Fortunately, it took the jury just 17 minutes to dismiss the defendant’s excuses and make this community’s feelings perfectly clear: It’s not all right to beat on women and children. Not now. Not ever. No matter what.
Thank goodness for that jury.
We hope that people heed the message.
Domestic violence remains a scourge for this, our beloved community.
Of course, it’s not just Rim Country: Domestic violence remains the single most common violent crime — and the most dangerous of calls for police officers.
We focused relentlessly on domestic violence early last year, when we got a look at the Payson crime statistics. While most types of crime have declined steadily in recent years, domestic violence calls have risen alarmingly. We suspect this reflects the impact of the recession and the sickly job market even in the face of the so-called recovery. Economic difficulties add to family stress. They also make it much harder for women with children in violent relationships to make their escape.
The chronic, debilitating crisis took a horrifying turn into stark tragedy late in the year with a murder-suicide in the heart of this community in a case that had all the hallmarks of the inexorable pattern of domestic violence.
We wish we could say that the terrible toll of this persistent crime had finally gotten the attention of police, prosecutors and lawmakers. Sadly, we can’t make that claim. After all, the only domestic violence shelter in Rim Country last year suffered a staggering $140,000 cut in state and federal support. The Time Out Shelter had saved lives and offered shelter to hundreds of women and children — but must scrounge for spare change and thrift shop sales to keep going.
So we will continue to focus on this complex and tragic problem to help articulate this community’s absolute disdain for those who would turn to violence in even this most intimate and vital a relationship. We’ll continue to focus on this issue in hopes of giving heart to the victims — and giving pause to the perpetrators.
Of course, in the end it depends on the police, prosecutors — and finally juries — to put an end to this terrible scourge, which leaves its scars on children and breeds in the darkness of our denial.
In the meantime, at least one jury has made its views clear.
It’s not all right to batter women and children.
Not now. Not ever.
A new protector
Rim Country has gained a valuable protector.
Department of Public Safety Sgt. Erik Axlund has moved to Payson to take command of a 140-square-mile patrol district centered on this town.

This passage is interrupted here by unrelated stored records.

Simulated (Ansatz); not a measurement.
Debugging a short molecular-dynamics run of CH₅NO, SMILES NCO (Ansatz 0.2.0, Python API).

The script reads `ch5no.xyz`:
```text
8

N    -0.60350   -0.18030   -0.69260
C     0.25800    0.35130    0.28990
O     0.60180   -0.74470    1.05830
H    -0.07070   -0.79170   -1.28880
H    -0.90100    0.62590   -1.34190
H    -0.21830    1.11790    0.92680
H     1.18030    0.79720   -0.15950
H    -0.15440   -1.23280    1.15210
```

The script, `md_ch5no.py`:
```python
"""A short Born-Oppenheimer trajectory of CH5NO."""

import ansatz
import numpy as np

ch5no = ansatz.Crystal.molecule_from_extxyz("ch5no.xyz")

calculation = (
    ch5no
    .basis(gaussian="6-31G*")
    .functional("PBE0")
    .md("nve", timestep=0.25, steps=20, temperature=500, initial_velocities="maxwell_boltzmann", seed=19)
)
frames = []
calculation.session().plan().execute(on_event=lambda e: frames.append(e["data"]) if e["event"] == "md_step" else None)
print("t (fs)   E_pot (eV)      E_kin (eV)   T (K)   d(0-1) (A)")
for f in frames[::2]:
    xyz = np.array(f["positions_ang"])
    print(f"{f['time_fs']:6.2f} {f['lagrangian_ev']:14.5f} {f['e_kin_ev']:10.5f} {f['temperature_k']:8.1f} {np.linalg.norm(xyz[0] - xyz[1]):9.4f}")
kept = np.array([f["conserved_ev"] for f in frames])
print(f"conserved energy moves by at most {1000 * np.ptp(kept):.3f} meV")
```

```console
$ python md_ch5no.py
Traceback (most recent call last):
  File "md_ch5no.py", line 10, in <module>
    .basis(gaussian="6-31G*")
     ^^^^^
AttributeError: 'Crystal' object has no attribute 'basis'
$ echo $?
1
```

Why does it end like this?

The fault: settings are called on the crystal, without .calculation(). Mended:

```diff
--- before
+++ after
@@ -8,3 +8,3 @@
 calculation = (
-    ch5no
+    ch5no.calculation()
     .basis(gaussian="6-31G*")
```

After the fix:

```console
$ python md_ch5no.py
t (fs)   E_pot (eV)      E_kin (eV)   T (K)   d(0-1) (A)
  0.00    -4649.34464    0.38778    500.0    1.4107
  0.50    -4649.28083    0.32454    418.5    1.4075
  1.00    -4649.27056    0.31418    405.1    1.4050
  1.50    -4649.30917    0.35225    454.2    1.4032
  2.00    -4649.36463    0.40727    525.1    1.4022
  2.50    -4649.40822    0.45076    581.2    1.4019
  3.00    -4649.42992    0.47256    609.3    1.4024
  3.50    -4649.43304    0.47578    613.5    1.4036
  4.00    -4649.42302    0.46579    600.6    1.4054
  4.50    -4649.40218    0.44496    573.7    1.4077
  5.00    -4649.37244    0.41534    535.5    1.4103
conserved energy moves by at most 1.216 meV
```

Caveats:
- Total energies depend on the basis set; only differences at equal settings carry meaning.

He’ll oversee five officers who patrol the state highways in the region.
The winter storm that hit Rim Country this weekend underscored the challenges of patrolling this vital area of central Gila County. Millions of drivers rush through the region on our highways, many not used to the sometimes-treacherous driving conditions.
Sgt. Axlund fills a command slot left vacant for far too long, which has hampered the vital relationship between the state and local fire departments and police forces. As recent major pileups on the highway have demonstrated, lives depend on the close cooperation between an array of agencies. Unfortunately, the state Legislature has chosen to undercut that vital cooperation with some of its recent budget decisions — like the decision to filch $325,000 in state-shared gas tax money Gila County had relied on to maintain its roads and fund the sheriff’s department. We hope that the state will return that money, now that its revenues have largely recovered.
Of course, none of that should affect the warm welcome Axlund will receive as he takes command. He offers broad experience in the field to go with his criminal justice degree from Northern Arizona University. He’s bringing his family and plans to put down roots in the community he protects. So we welcome our newest protector — and honor his willingness to put his life on the line to protect our beloved community.